Poland’s President Karol Nawrocki vetoed Bill 1424 on December 1, 2025, blocking Poland’s national implementation of the EU MiCA framework and warning it threatened “the freedoms of Poles, their property, and the stability of the state.” The decision immediately halted the law’s progress and left domestic crypto firms without a national path to MiCA authorization, creating legal and commercial uncertainty.
A veto driven by concerns over speech, complexity and market fairness
The president’s objections focused on three major risks he associated with Bill 1424. First, a proposed “single-click” power allowing the Polish Financial Supervision Authority (KNF) to block crypto-related websites was criticized as an opaque mechanism that could endanger free speech. Second, the bill’s more than 100 pages were deemed unnecessarily complex compared with shorter regional implementations. Third, planned supervisory fees were viewed as prohibitively high and likely to disadvantage startups in favor of large foreign firms and banks. Presidential spokesperson Rafał Leśkiewicz labeled the draft a “legal dud,” and Nawrocki framed the veto as a defense of market freedoms.
MiCA — the EU’s Markets in Crypto-Assets framework — seeks to harmonize crypto-asset rules across member states, and national laws like Bill 1424 are the gateway for firms to obtain mandatory EU-level authorization.
The veto produced a regulatory vacuum: without a national implementation, Polish companies cannot apply for MiCA authorization and therefore cannot operate under EU-wide permissions. The government warned that this would isolate domestic firms and push them to relocate to EU jurisdictions with established MiCA pathways, carrying risks of lost tax revenue and diminished domestic innovation. Finance Minister Andrzej Domański described the aftermath as “chaos and a vacuum,” accusing the president of giving “scammers a free pass.”

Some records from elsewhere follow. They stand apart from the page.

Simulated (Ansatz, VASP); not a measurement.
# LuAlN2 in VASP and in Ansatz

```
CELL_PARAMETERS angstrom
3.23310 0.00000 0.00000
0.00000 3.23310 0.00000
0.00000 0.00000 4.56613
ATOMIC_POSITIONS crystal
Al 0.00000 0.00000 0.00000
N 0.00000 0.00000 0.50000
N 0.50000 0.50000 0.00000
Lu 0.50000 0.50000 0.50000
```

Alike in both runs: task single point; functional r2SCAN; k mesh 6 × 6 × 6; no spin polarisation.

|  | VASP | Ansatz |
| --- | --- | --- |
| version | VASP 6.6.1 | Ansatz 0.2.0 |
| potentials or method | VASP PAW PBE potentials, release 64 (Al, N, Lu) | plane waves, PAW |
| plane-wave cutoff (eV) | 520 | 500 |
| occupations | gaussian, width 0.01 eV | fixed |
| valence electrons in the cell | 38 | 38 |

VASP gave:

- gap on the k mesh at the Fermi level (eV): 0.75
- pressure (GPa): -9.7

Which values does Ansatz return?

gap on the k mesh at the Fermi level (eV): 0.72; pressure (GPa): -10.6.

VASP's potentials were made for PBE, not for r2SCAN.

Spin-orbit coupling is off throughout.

Political reactions split sharply. Opposition and pro-crypto voices hailed the veto as a victory for market freedom, with Sławomir Mentzen arguing the bill would have “destroyed the Polish cryptocurrency market.” Meanwhile, the ruling coalition condemned the move and noted that overriding the veto requires a three-fifths Sejm majority, a threshold difficult to reach.
Operational disruptions were immediate: the veto froze the licensing route Polish authorities had planned, forcing firms to wait for a revised bill or seek authorization abroad. This delay carries into a period of legal uncertainty ahead of MiCA’s full EU application, which the government has repeatedly tied to December 2026.
The veto preserves a constitutional check on expansive digital regulation but places Poland’s crypto sector in regulatory limbo with clear commercial and fiscal downsides.